[PATCH] D89618: [AMDGPU] Optimize waitcnt insertion for flat memory operations
Stanislav Mekhanoshin via Phabricator via llvm-commits
llvm-commits at lists.llvm.org
Tue Oct 20 01:16:48 PDT 2020
rampitec added a comment.
In D89618#2341074 <https://reviews.llvm.org/D89618#2341074>, @t-tye wrote:
> In D89618#2340966 <https://reviews.llvm.org/D89618#2340966>, @rampitec wrote:
>
>> JFYI how much it will help actual programs after it is fixed is unclear. It will likely change a lot of lit tests, but actual effect on real programs would depend on FE and language rules. And inlining of course, as usual.
>
> It did change 46 lit tests. I agree it is unclear how much it will help. But the GLOBAL and SCRATCH flat operations seem like they may avoid the pessimistic waitcnt 0.
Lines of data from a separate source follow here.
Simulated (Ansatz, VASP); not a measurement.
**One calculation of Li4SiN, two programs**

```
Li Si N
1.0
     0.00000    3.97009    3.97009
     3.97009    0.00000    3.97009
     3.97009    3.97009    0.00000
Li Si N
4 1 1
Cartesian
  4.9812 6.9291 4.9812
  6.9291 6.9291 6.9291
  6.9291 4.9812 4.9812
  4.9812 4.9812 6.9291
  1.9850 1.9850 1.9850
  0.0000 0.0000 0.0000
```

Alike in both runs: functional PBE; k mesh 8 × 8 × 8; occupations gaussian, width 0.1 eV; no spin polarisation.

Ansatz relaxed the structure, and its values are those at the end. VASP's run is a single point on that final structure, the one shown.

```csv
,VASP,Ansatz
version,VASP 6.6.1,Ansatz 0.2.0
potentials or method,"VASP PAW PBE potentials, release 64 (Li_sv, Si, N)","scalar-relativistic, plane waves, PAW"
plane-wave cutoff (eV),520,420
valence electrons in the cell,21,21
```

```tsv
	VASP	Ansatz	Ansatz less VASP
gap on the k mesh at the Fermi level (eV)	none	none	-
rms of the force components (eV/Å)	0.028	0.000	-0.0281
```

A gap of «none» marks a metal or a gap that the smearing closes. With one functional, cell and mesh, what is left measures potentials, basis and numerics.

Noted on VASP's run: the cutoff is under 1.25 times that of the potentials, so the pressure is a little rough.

Right. Out of these 46 lit tests I was looking for for a very specific one, wanting to ask to write one if it does not exist. This one does exist and it is failing.
================
Comment at: llvm/test/CodeGen/AMDGPU/waitcnt.mir:66
# CHECK: FLAT_LOAD_DWORD
-# GFX89: S_WAITCNT 112
+# GFX89: S_WAITCNT 3952
# CHECK: FLAT_LOAD_DWORDX4
----------------
t-tye wrote:
> rampitec wrote:
> > t-tye wrote:
> > > rampitec wrote:
> > > > That one was not supposed to change? The pointer is flat here.
> > > Yes. Previously it was "s_waitcnt vmcnt(0) lgkmcnt(0)". Now it is "s_waitcnt vmcnt(0)" as the address space of global16 is 1 which is GLOBAL. Therefore there is no need to wait on LGKM.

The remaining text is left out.